Obtaining transferable duty credit scrips made easier
Source: TNC Rajagopalan / New Delhi April 06, 2009, 0:09 IST
Ref: Handbook of Procedures (FTP)
The Director General of Foreign Trade has notified the procedures for executing legal undertaking and bank guarantee for obtaining transferable duty credit scrips under Duty Entitlement Passbook scheme and under the reward schemes such as Focus Product Scheme, Focus Market Scheme etc. before realisation of export proceeds. The formats of legal undertaking and bank guarantee have also been notified
The good news is recognised export houses and PSUs need not furnish bank guarantees. Manufacturer exporters registered with Central Excise and with exports in the preceding two years of at least Rs 1 crore and manufacturer exporters who have paid excise duty of over Rs 1 crore in the preceding year need not execute bank guarantee.
The relevant Public Notice (no. 167/2008 dated 30th March 2009) says the applicant shall execute the legal undertaking and bank guarantee as per Customs circular no. 58/2004 dated 21st October 200 4. The said circular exempts exporters who have a turnover (physical exports) of Rs 5 crore in the current or preceding fiscal and having a track record of three years of exports.
Other manufacturer exporters need furnish bank guarantee of only 15 per cent of the amount of legal undertaking. Other exporters have to furnish bank guarantee covering 100 per cent of the amount involved.
Apparently, the amount of legal undertaking should cover the full duty credit amount. The exporter, however, has the option to file a revolving legal undertaking for a higher amount which will act as a limit i.e., within the limit, it will be debited if a duty credit scrip is issued and credited whenever the exporter submits evidence of realisation of export proceeds relating to any shipping bill against which the duty credit scrip was issued.
The revolving legal undertaking has to be submitted separately for each scheme. The legal undertaking/bank guarantee should be kept valid for 24 months from the let export order date. Perhaps, the DGFT expects that few payments will be delayed beyond 24 months from the date of exports.

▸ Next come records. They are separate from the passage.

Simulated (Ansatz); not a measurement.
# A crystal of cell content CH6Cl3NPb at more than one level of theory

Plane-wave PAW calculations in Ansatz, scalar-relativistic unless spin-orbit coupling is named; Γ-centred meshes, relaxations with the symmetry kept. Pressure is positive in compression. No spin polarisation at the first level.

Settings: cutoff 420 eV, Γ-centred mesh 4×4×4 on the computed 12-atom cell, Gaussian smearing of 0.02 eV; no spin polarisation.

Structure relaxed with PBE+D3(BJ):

The DGFT circular says that in case the export proceeds are not realised within 12 months of export, the exporter should either produce Reserve Bank approval extending the period for realisation of export proceeds or deposit amount equal to the duty credit or produce duty credit scrip for debit of equivalent amount within further 60 days failing which he will have to pay, in addition, 15 per cent per annum interest on the duty credit amount. The legal undertaking/bank guarantee will be enforced if the exporter does not surrender the benefits.
The Customs credit the duty drawback at All Industry Rates in the exporter’s bank account immediately after shipment based on only a declaration along with the shipping bill. The exporter is not required to submit a bond or bank guarantee but a six monthly certificate of export bills outstanding beyond the period allowed by RBI from authorised dealer(s) or chartered accountant.